The use to which his ideas had to be put gave Dr. Reed an excellent test of their reliability. No doubt he passed through many stages of doubt as he investigated one theory after another. And he could not feel reasonably sure that he was right and had mastered his problem until his final hypothesis had been shown to hold good under varying actual conditions.
What test has the ordinary student for knowing when he knows a thing well enough to leave it? He may set up specific purposes to be accomplished, as has been suggested. Yet even these may be only ideas; what means has he for knowing when they have been attained? It is a long distance from the first approach to an important thought, to its final assimilation, and nothing is easier than to stop too soon. If there are any waymarks along the road, indicating the different stages reached; particularly, if there is a recognizable endpoint assuring mastery, one might avoid many dangerous headers by knowing the fact. Or is that particularly what recitations and marks are for? And instead of expecting an independent way of determining when he has mastered a subject, should the student simply rely upon his teacher to acquaint him with that fact?
7. The tentative attitude as a seventh factor in study
Investigators of the source of yellow fever previous to Dr. Reed reached conclusions as well as he. But, in the light of later discovery, they appear hasty and foolish, to the extent that they were insisted upon as correct. A large percentage of the so-called discoveries that are made, even by laboratory experiment, are later disproved. Even in regard to this very valuable work of Dr. Reed and his associates, one may feel too sure. It is quite possible that future study will materially supplement and modify our present knowledge of the subject. The scientist, therefore, may well assume an attitude of doubt toward all the results that he achieves.
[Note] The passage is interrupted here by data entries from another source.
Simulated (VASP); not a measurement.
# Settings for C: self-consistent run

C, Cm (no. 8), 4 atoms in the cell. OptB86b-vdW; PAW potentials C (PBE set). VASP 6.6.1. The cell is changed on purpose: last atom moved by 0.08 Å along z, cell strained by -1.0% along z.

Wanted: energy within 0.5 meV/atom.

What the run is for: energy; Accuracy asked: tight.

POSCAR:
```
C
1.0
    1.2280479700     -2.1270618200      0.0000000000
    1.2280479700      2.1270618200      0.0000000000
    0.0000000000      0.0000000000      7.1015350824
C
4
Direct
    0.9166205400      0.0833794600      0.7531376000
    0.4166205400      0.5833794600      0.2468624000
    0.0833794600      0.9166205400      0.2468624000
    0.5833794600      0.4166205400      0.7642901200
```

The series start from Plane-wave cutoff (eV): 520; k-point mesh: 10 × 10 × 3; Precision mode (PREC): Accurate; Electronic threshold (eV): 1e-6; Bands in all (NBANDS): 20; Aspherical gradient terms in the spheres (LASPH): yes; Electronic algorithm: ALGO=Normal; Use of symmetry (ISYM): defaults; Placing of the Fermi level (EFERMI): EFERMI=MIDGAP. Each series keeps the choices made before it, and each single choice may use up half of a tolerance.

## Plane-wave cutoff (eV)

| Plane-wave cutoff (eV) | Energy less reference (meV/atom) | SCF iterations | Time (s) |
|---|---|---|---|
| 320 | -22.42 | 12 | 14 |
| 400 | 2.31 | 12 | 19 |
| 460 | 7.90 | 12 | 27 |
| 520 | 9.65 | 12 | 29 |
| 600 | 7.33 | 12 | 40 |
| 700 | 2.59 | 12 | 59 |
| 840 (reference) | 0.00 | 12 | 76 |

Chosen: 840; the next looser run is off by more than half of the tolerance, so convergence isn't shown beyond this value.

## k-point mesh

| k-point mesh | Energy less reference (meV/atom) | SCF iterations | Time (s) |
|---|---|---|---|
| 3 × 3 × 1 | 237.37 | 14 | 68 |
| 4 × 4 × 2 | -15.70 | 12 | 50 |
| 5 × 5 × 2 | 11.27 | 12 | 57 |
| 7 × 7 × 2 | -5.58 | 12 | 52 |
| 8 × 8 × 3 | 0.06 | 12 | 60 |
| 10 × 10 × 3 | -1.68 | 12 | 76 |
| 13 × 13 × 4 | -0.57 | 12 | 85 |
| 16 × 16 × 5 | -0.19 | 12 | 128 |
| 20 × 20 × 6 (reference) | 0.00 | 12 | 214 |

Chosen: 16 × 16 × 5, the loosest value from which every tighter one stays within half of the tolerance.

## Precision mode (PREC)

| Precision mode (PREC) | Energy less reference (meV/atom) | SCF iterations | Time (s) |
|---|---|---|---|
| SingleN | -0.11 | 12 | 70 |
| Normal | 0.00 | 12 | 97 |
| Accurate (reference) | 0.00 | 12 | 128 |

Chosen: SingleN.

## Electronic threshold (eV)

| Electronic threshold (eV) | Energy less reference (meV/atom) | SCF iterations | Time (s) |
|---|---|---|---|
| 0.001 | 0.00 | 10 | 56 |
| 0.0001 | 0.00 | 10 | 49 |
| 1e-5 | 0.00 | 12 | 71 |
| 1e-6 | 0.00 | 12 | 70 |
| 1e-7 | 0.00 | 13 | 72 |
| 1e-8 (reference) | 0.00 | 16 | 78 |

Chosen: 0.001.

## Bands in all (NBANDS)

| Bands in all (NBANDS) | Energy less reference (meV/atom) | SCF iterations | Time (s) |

Does the same hold for the young student? Is all our knowledge more or less doubtful, so that we should hold ourselves ready to modify our ideas at any time? And, remembering the common tendency to become dogmatic and unprogressive on that account, should the young student, in particular, regard some degree of uncertainty about his facts as the ideal state of mind for him to reach? Or would such uncertainty too easily undermine his self-confidence and render him vacillating in action? And should firmly fixed ideas, rather than those that are somewhat uncertain, be regarded as his goal, so that the extent to which he feels sure of his knowledge may be taken as one measure of his progress? Or can it be that there are two kinds of knowledge? That some facts are true for all time, and can be learned as absolutely true; and that others are only probabilities and must be treated as such? In that case, which is of the former kind, and which is of the latter?
8. Provision for individuality as an eighth factor in study
The scientific investigator must determine upon his own hypotheses; he must collect and organize his data, must judge their soundness and trace their consequences; and he must finally decide for himself when he has finished a task. All this requires a high degree of intellectual independence, which is possible only through a healthy development of individuality, or of the native self.
A normal self giving a certain degree of independence and even a touch of originality to all of his thoughts and actions is essential to the student's proper advance, as to the work of the scientist. Should the student, therefore, be taught to believe in and trust himself, holding his own powers and tendencies in high esteem? Should he learn even to ascribe whatever merit he may possess to the qualities that are peculiar to him? And should he, accordingly, look upon the ideas and influences of other persons merely as a means—though most valuable—for the development of this self that he holds so sacred? Or should he learn to depreciate himself, to deplore those qualities that distinguish him from others? And should he, in consequence, regard the ideas and influences of others as a valuable means of suppressing, or escaping from, his native self and of making him like other persons?
Here are two very different directions in which one may develop. In which direction does human nature most tend? In which direction do educational institutions, in particular, exert their influence? Does the average student, for example, subordinate his teachers and the ideas he acquires to himself? Or does he become subordinated to these, even submerged by them? This is the most important of all the problems concerning study; indeed, it is the one in which all the others culminate.